Digital Humanities in practice – Part 1
Nano Nagle Heritage Centre,
On Wednesday, 18th October 2017, I had the opportunity to visit Nano Nagle Place in Cork City with the Digital Humanities program at UCC. It was a valuable experience that expanded my understanding of the practical application of the training I receive as a Digital Humanities student. The introductory video found on the centre’s website http://nanonagleplace.ie/ is informative and highly worthwhile viewing to familiarise yourself with Nano Nagle and her work.
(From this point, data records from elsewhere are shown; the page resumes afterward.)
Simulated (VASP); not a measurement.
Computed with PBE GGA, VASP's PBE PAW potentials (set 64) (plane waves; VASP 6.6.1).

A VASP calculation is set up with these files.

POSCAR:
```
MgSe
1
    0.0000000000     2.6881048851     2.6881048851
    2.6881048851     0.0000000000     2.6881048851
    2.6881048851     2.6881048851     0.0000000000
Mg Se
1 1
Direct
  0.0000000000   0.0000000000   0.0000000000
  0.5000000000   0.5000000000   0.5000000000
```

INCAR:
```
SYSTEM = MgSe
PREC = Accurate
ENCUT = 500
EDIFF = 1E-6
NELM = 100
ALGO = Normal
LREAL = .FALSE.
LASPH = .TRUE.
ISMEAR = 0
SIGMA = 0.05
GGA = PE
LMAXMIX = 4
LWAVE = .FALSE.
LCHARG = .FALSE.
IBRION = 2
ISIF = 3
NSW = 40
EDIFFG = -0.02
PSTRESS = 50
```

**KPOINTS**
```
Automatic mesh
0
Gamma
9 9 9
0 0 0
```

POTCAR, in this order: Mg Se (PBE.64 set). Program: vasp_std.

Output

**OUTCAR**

Exiting the gift shop, and making our way into the heritage display, we were greeted by a large projection of an 18th Century map of Cork City. The comparison between the dark streets of Cork described in the introductory video above, and this dark narrow entry into the heritage display, set the scene for a compelling narrative journey. Details of Nano’s life and work were displayed in various portions of the centre on walls and screens, and artefacts from her life, in glass cases. There was a heavy focus on the religious aspect of her life. As a consequence of Nano founding both the Ursulines (1771) and Presentation Sisters (1775) in Cork, she was able to accomplish greater outreach to the sick, poor, and uneducated. Through these orders Nano’s influence is still felt today. One interactive visual display depicted a map of Nano Nagle’s influence throughout the world, while another offered numerous videos to choose from each detailing the current work of these orders in different parts of the world.
The various methods adopted to present information, makes the history of Nano Nagle accessible to all ages. Information boards, on many occasions, were accompanied by audio and interactive visual presentations, adding depth of knowledge and experience to the static information. In the choir-stalls visitors can sit down and have a ‘gaming-chair’ experience, with an interactive screen in front, and speakers in surround-sound cradling your head.
There are fixed displays, as well as full wall projected images and videos. Preserving and presenting information in this manner ensures that the story of Nano is not lost, only to be told within the religious orders she founded. In an age where entertainment is interactive, this heritage centre provides an engaging experience in which visitors can pick and choose how they assimilate information. While there is a natural “visitor-flow” through the centre, there are no guards dictating that you cannot re-visit a section, or re-examine an artefact, digital or otherwise.
The architecture and acoustics of the church, pose a small problem to the audio information delivered at various points therein.
The movement and light chatter of 20+ respectful students resonated through the room and disrupted the audio portion of on-going presentations. Perhaps this could be solved by having headphones available at certain AV stations.
The heritage centre is ideally situated. The winding veins of Cork City are the narrow streets that Nano walked. This centre would be an asset in any part of the city, but locating it within a stone’s throw of the current Presentation Sisters Convent, ensures that visitors are mindful that her legacy lives on. Volunteers and goodwill are still the lifeblood of this city.